…but I think now I need to start asking God for strength to handle the pain and not dream anymore…
but i keep getting the answer that i need to pray unceasingly… but you know I guess u hear what you want to hear…
I know Jesus has been with me all my life and I know that he will be there for me through this as well… the only problem is that all this time i had the conviction that i was living by the Lord’s word but i made so many mistakes in this marriage that I dont have the conviction anymore…
let me know what you think… should i continue to pray for reconciliation?
i know that my pastor friend told me that we pray by faith and not by sight.
Mariam,
I have been following your story in these forums, and I am so happy to see you post this.
While I do believe that God does not want truly sacramental marriages to end in divorce, and while I do believe that prayer can work miracles, I am glad to see you have begun to open yourself up to the possibility that God already
has answered your prayer but that you have not been listening. As human beings, it is very difficult for us to accept God’s will when it does not agree with our own will, and as a result, we sometimes search for signs – anything and everything to help us keep our hopes alive, even when God has already answered “no.”
I am a divorced woman. After three and a half years of marriage, I was the one who made the decision to separate from my husband (we divorced four months later) after months and months of prayer, searching for ways to resolve our differences because
I didn’t want to fail. Today, I am in the midst of the annulment process, my husband has remarried, and I am finally coming to the understanding my mistake wasn’t necessarily in ending my marriage but, instead, was in entering it – because entering into it did not match God’s plan for my life – by my own will instead of His.
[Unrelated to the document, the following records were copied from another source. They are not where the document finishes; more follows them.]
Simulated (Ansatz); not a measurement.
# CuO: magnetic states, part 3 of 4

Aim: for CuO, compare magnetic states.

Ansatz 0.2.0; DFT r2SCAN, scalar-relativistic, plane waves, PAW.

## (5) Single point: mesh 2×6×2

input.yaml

It is possible that God will eventually answer your prayers for reconciliation in the affirmative, but it is also possible that His plan is more complex. It may be that your husband has reconciled his decision with God, that a period of separation is a trial you must overcome in your marriage, that divorce is the path that must be taken in order to place you both back on track with God’s plan (in which case, something was likely wrong from the beginning, as in my case), or any number of other things you, I, or any other members of these forums do not see or understand. In any case, there is a point in every petition to God that we must stop praying for what
we want and start praying for what
He wants (and for the ability to accept it). Place it in God’s hands, and allow yourself to find out what He has in store for you. In these things, you are in my prayers.